Produced and directed by Jacques Tati; written by Mr. Tati and Jacques Legrange; directors of photography, Jean Badal and Andreas Winding; edited by Gerard Pollicand; music by Francis Lemarque and James Campbell; production designer, Eugène Roman; released by Continental Films. Running time: 108 minutes.

Style

Tati wanted the film to be in color but look like it was filmed in black and white – an effect he had previously employed to some extent in Mon Oncle. Predominant colors are in shades of grey, blue, black, and greyish white. Green and red are used as occasional accent colors: for example, the greenish hue of patrons lit by a neon sign in a sterile and modern lunch counter, or the flashing red light on an office intercom. It has been said that Tati had one red item in every shot. Except for a single flower stall, there are no genuine green plants or trees on the set, though dull plastic plants adorn the outer balconies of some buildings, including the restaurant (the one location shot apart from the road to the airport). Thus, when the character of Barbara arrives at the Royal Garden restaurant in an emerald green dress seen as ‘dated’ by the other whispering female patrons clothed in dark attire, she visually contrasts not only with the other diners, but also with the entire physical environment of the film. As the characters in the restaurant scene begin to lose their normal social inhibitions and revel in the unraveling of their surroundings, Tati intensifies both color and lighting accordingly: late arrivals to the restaurant are less conservative, arriving in vibrant, often patterned clothing.
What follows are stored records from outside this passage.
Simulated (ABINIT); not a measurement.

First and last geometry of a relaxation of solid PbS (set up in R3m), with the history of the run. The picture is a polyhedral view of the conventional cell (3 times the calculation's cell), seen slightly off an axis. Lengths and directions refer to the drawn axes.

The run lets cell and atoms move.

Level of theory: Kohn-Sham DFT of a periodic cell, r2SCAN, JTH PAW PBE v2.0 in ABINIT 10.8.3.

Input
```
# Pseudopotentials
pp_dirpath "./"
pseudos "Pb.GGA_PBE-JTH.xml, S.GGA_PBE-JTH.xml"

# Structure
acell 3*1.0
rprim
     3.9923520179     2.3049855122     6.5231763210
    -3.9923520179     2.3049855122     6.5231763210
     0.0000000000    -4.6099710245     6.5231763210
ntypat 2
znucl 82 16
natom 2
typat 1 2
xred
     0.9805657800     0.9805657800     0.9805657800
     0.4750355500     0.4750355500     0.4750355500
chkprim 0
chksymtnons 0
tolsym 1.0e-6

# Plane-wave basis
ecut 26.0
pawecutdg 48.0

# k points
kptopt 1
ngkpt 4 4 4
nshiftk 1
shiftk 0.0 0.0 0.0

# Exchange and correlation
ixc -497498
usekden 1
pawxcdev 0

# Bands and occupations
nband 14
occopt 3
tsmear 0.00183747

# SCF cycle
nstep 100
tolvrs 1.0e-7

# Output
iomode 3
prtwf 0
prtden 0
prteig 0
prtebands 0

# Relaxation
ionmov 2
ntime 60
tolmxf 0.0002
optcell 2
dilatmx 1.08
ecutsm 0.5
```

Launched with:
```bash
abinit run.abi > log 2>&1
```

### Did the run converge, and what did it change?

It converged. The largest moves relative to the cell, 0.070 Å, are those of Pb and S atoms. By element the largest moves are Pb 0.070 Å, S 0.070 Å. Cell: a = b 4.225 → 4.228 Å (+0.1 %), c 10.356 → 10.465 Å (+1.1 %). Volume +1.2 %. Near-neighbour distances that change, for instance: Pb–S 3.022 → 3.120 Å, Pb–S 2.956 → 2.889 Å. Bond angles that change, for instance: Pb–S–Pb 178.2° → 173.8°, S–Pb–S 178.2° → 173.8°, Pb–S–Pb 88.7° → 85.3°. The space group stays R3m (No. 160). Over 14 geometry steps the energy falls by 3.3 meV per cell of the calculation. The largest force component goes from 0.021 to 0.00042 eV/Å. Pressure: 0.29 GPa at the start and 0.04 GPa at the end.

Tati detested close-ups, considering them crude, and shot in medium-format 70 mm film so that all the actors and their physical movements would be visible, even when they were in the far background of a group scene. He used sound rather than visual cues to direct the audience’s attention; with the large image size, sound could be both high and low in the image as well as left and right. As with most Tati films, sound effects were utilized to intensify comedic effect; Leonard Maltin wrote that Tati was the “only man in movie history to get a laugh out of the hum of a neon sign!” Almost the entire film was dubbed after shooting; the editing process took nine months.

Philip Kemp has described the film’s plot as exploring “how the curve comes to reassert itself over the straight line”. This progression is carried out in numerous ways. At the beginning of the film, people walk in straight lines and turn on right angles. Only working-class construction workers (representing Hulot’s ‘old Paris’, celebrated in Mon Oncle) and two music-loving teenagers move in a curvaceous and naturally human way. Some of this robotlike behavior begins to loosen in the restaurant scene near the end of the film, as the participants set aside their assigned roles and learn to enjoy themselves after a plague of opening-night disasters. Throughout the film, the American tourists are continually lined up and counted, though Barbara keeps escaping and must be frequently called back to conform with the others. By the end, she has united the curve and the line (Hulot’s gift, a square scarf, is fitted to her round head); her straight bus ride back to the airport becomes lost in a seemingly endless traffic circle that has the atmosphere of a carnival ride.